What is the fundamental group of X?

[quasar987]

Compute the fundamental group of the space

X:=((S^1\times S^1) \sqcup (S^1\times S^1))/\sim

where ~ is the equivalence relation

(e^{it},e^{it}) \sim (1,e^{2it})

meaning the diagonal of the first torus is identified and wrapped around twice the second generating circles.

Call T_A the first torus and T_B the second one. I tried using Van Kampen with U=[T_A u (nbhd of the 2nd generating circle of T_B)]/~ and V = [(nbhd of the diagonal in T_A) u T_B]/~.

We have that U n V had the homotopy type of a cicle and V has the homotopy type of a torus, but U has the homotopy type of T_A/~ i.e. a torus with the first half of its diagonal identified with the second half. What is the pi_1 of that? :(

Anyone sees a way to compute pi_1(X) by Van Kampen or otherwise?

 

[mathwonk]

well i'll just guess. it seems like the free product of two copies of ZxZ, with (1,1) in one copy identified with (0,2) in the other.?

 

[quasar987]

This would be my guess also...

More precisely, the group with presentation

< Z² x Z² | (1,1) = (0,2) >

But how to proof it?

 

[mathwonk]

except free product is not cross product. it is much bigger.

 

[mathwonk]

well that seems to be exactly what van kampen's theorem says.

 

[quasar987]

Well, there seems to be a missing piece in order to apply V-K.. that is to prove that the fundamental group of T² with the first half of its diagonal identified with its second half is indeed still just Z².

 

[mathwonk]

yes apparently i was too hasty.

 

[mathwonk]

ok, I am assuming that the torus with those identifications is essentially the same as a rectangle with all four edges identified. I.e. I am deforming the diagonal into the union of two contiguous edges. Then it seems to me that Van Kampen implies that space has fundamental group Z.

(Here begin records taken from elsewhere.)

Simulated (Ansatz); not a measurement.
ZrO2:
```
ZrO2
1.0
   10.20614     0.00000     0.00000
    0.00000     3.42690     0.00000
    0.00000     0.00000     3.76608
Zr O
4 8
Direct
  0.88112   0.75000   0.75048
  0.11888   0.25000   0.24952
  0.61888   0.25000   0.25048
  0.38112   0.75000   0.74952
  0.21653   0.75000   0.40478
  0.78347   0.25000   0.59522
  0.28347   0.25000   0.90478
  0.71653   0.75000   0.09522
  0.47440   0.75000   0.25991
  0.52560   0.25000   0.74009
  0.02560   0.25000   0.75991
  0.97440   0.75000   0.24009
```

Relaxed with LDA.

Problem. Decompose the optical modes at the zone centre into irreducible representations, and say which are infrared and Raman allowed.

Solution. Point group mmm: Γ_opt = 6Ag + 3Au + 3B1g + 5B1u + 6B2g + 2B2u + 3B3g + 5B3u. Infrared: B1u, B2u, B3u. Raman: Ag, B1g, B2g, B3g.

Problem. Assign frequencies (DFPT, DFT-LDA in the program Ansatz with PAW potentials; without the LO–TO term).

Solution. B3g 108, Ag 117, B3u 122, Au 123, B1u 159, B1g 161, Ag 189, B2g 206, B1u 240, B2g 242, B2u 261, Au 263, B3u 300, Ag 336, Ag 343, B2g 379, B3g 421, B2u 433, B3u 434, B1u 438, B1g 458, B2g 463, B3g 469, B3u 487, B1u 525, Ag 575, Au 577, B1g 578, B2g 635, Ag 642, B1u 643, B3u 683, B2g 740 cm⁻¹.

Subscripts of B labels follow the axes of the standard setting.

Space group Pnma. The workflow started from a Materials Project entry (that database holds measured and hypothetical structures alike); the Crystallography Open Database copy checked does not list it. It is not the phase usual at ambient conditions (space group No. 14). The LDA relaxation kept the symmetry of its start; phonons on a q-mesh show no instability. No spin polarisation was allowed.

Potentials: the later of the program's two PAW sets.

So then one can proceed with the Van Kampen result on the full space. I.e. then one has the free product Z*(Z^2). modded out by something.

 

[mathwonk]

hmmm.. i guess I'm not too good at this. now it looks to me as iof the fundamentl group of the space you ask about is generated by two generators a,b with one relation a.b^2 = b^2.a ?

My idea was that you can represent a torus as a rectangle with opposite sides identified. And then if you cut along the diagonal and glue two opposite sides, you can represent it as a parallelogram with opposite side identified, where now two of the opposite sides are the original diagonal.So now it seems to me that instead of the diagonal we can think of gluing one loop of the torus to twice a loop of the other torus. so now i seem to get the group with 4 generators a,b,c,d, with relations, cd = dc, ab^2 = b^2.a, and b = c.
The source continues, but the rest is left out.